Baseline, not base line...

Baseline, not base line…

Measuring a process generates a baseline.  By contrast, a benchmark is a comparison of a baseline to another baseline.  Benchmarks can compare baselines to other internal baselines or external baselines.  I am often asked whether it possible to externally benchmark measures and metrics that have no industry definition or occasionally are team specific. Without developing a common definition of the measure or metric so that data is comparable, the answer is no.  A valid baseline line and benchmark requires that the measure or metric being collected is defined and consistently collected by all parties using the benchmark.

Measures or metrics used in external benchmarks need to be based on published or agreed upon standards between the parties involved in the benchmark.  Most examples of standards are obvious.  For example, in the software field there are a myriad of standards that can be leveraged to define software metrics.  Examples of standards groups include: IEEE, ISO, IFPUG, COSMIC and OMG. Metrics that are defined by these standards can be externally benchmarked and there are numerous sources of data.  Measures without international standards require all parties to specifically define what is being measured.  I recently ran across a simple example. The definition of a month caused a lot of discussion.  An organization compared function points per month (a simple throughput metric) to benchmark data they purchased.  The organization’s data was remarkably below the baseline.  The problem was that the benchmark used the common definition of a month (12 in a year) while their data used an internal definition of a 13 period year. The benchmark data or their data should have been modified to be comparable.

Applying the defined metric consistently is also critical and not always a given.  For example, when discussing the cost of an IT project understanding what is included is important for consistency.  Project costs could include hardware, software development and changes, purchased software, management costs, project management costs, business participation costs, and the list could go on ad-infinitum.  Another example might be the use of story points (a relative measure based on team perception), while a team may well be able to apply the measure consistently because it is based on perception comparisons, outside of the team would be at best valueless and at worst dangerous.

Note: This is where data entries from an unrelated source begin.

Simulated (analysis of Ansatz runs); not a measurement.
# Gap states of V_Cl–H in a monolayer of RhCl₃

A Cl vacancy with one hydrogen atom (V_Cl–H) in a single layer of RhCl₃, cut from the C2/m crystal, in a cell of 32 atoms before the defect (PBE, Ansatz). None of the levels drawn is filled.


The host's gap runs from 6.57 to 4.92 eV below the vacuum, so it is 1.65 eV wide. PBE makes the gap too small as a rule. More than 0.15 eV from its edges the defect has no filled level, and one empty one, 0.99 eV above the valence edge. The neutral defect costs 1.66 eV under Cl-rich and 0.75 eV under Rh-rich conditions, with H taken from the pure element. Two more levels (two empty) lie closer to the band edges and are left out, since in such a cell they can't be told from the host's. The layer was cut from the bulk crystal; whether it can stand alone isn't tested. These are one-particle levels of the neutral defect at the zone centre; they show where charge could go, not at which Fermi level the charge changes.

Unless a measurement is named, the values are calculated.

The data needed to create a baseline and for a benchmark comparison must be based on a common definition that is understood by all parties, or the results will generate misunderstandings.  A common definition is only a step along the route to a valuable baseline or benchmark, the data collection must be done on a consistent basis.  It is one thing to agree upon a definition and then have that definition consistently applied during data collection. Even metrics like IFPUG Function Points, which have a standard definition and rigorous training, can show up to a five percent variance between counters.  Less rigorously defined and trained metrics are unknowns that require due diligence by anyone that use them.